Dd is almost 14,with AS.
All of December has been hard work, as many of you will understand.
However, I really feel that I have reached my limit and am exhausted.
It's the constant need to know: What's happening next? What should she wear? Are we watching a DVD at x time, cos we always do that at Christmas? Where will her presents go? Etc;etc. Oh and as her anxiety levels are up, her need for reassurance about everything is massively increased. It's as though the same questions and statements are on an endless loop with her.
As loads of you will have had the same issues, I'm sure you 'get' what it's like.
We have strategies in place and she is so much better at coping as she gets older, but it's bloody hard work.
It's so intense and suffocating at times and I feel like I need to go and hide in the bathroom to have a good cry.

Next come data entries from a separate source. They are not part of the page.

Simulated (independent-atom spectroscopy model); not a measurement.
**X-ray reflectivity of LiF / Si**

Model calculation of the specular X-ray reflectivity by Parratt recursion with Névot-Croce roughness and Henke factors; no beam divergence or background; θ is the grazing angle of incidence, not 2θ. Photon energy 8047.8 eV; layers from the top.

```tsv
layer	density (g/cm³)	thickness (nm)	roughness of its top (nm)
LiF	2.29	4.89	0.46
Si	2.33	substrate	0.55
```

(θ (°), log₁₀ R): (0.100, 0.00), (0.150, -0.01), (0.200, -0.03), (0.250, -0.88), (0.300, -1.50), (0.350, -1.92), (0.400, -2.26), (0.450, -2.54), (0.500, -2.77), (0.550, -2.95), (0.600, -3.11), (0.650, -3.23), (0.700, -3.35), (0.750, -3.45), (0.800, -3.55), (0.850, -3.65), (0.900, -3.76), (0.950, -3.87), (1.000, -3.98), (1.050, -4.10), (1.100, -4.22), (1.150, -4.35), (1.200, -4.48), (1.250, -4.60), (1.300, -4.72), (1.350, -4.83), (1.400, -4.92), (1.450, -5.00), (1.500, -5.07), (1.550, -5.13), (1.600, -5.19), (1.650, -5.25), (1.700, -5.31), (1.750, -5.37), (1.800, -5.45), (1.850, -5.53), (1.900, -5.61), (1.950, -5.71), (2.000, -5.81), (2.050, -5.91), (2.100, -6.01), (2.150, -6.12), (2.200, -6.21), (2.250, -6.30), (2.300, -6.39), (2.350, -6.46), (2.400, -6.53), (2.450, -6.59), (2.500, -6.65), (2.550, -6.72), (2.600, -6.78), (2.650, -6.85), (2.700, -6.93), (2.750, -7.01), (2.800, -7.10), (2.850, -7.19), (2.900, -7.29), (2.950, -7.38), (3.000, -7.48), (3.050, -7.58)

She is sleeping at GPs tonight with her sister, 'suggested' by dh and I! She enjoys it and is happy to go, but I am fully expecting countless texts. She is also really stressed about tomorrow's change in routine and countless other issues.
In some ways, it would be easier to abandon the sleepover, but I am so desperate for some time to try to recharge my batteries and to try to switch off.
Sorry for the whinge, I just felt like I needed to get it all off my chest in a safe place. I don't want to get upset in RL and unsettle dd any more.